Out-Law News 1 min. read
02 Mar 2012, 2:17 pm
The practice of cheques being sent and accepted is "extremely surprising ... [and] contrary to guidance", according to a summary of a High Court ruling in the case of Keane Property Ltd and the Secretary of State for Communities and Local Government issued yesterday.
Keane appealed against the rejection of planning applications for two schemes. In each case it had included cheques with the applications to provide for suitable alternative natural green space (SANGS). This was instead of giving legally binding undertakings in relation to SANGS.
The report of the ruling, which has not yet been published in full, said that "it was very strange that a party could give a cheque to the body in whose decision it had an interest, regardless of the fact that the cheque would not be paid in until after the decision was made".
Keane applied for permission to build eight bungalows and in support of the application included cheques payable to the local planning authority for the provision of SANGS to mitigate the adverse effect of the development.
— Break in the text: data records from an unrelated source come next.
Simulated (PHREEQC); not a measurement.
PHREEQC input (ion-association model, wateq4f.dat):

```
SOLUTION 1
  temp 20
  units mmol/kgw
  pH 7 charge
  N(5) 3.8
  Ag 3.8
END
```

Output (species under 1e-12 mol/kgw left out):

The local planning authority rejected the application and returned the cheques to Keane and asked Keane to provide unilateral undertakings instead of the cheques.
Keane appealed to the Secretary of State against the refusal of planning permission. The inspector appointed by the Secretary of State to hear the appeal rejected it on the grounds that the development would adversely affect the character and appearance of the area. The inspector's decision discussed the cheques but said that he gave the issue little weight.
Keane then applied to High Court, on a number of grounds, for the inspector's decision to be quashed. One of Keane's grounds of claim was that the inspector had acted in error in the way he dealt with the local authority's return of the cheques.
The High Court ruled that the inspector's decision was reasonable and that Keane's criticisms of the inspector in relation to the cheques were immaterial to the inspector's overall decision.
The Court said that "it was plain that the inspector's view would have been the same whether the cheques had been kept or returned by the local authority", the report said.